South Korea yesterday conducted a large-scale live fire exercise on the East Sea, where North Korea has been upping tensions with a series of missile and rocket launches supervised by North Korean leader Kim Jong-un.
The drill involving K-9 self-propelled artillery units and 130mm multiple rocket launchers was held in the coastal county of Goseong, South Korea, which borders North Korea.
The aim of the exercise was to role play “the scenario of a possible North Korean maritime provocation,” South Korean Ministry of National Defense spokesman Moon Sang-gyun told reporters.
It comes during an extended period of elevated military tensions on the Korean peninsula, triggered by Pyongyang’s fourth nuclear test on Jan. 6.
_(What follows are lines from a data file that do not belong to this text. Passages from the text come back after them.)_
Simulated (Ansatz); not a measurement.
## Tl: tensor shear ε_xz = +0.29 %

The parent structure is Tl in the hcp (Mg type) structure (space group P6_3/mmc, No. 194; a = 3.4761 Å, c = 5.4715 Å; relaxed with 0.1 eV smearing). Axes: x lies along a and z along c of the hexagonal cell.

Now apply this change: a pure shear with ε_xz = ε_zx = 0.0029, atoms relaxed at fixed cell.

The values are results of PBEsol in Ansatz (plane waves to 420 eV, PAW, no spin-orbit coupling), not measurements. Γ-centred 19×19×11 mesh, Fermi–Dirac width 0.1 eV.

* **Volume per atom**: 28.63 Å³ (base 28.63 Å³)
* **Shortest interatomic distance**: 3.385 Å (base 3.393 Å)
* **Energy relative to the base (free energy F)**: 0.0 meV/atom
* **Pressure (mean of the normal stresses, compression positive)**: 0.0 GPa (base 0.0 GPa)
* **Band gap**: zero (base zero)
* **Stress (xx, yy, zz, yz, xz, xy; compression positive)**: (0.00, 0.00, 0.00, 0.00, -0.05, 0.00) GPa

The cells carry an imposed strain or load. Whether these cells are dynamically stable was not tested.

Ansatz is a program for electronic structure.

Over the past month, Kim has personally monitored numerous rocket and missile launches into the East Sea (also known as the Sea of Japan), including the North’s first test of a medium-range ballistic missile for two years.
Late last month, Kim watched what state media called the nation’s largest-ever long-range artillery drill, involving multiple batteries of heavy-caliber units pounding an offshore island from a beach about 120km north of Goseong.
The muscle-flexing was largely a response to ongoing, large-scale military war games that South Korea and the US hold every year — much to Pyongyang’s fury.
Yesterday’s South Korean drill was focused on “mastering more efficient and accurate firing procedures at sea against enemy targets,” Moon said.
North Korea’s fourth nuclear test in January saw the UN Security Council — backed by Pyongyang’s main ally, China — impose its harshest sanctions to date over the country’s nuclear weapons program.
North Korea responded defiantly, claiming a series of key breakthroughs in its development of a long-range nuclear strike capability and threatening Seoul and Washington with nuclear attack.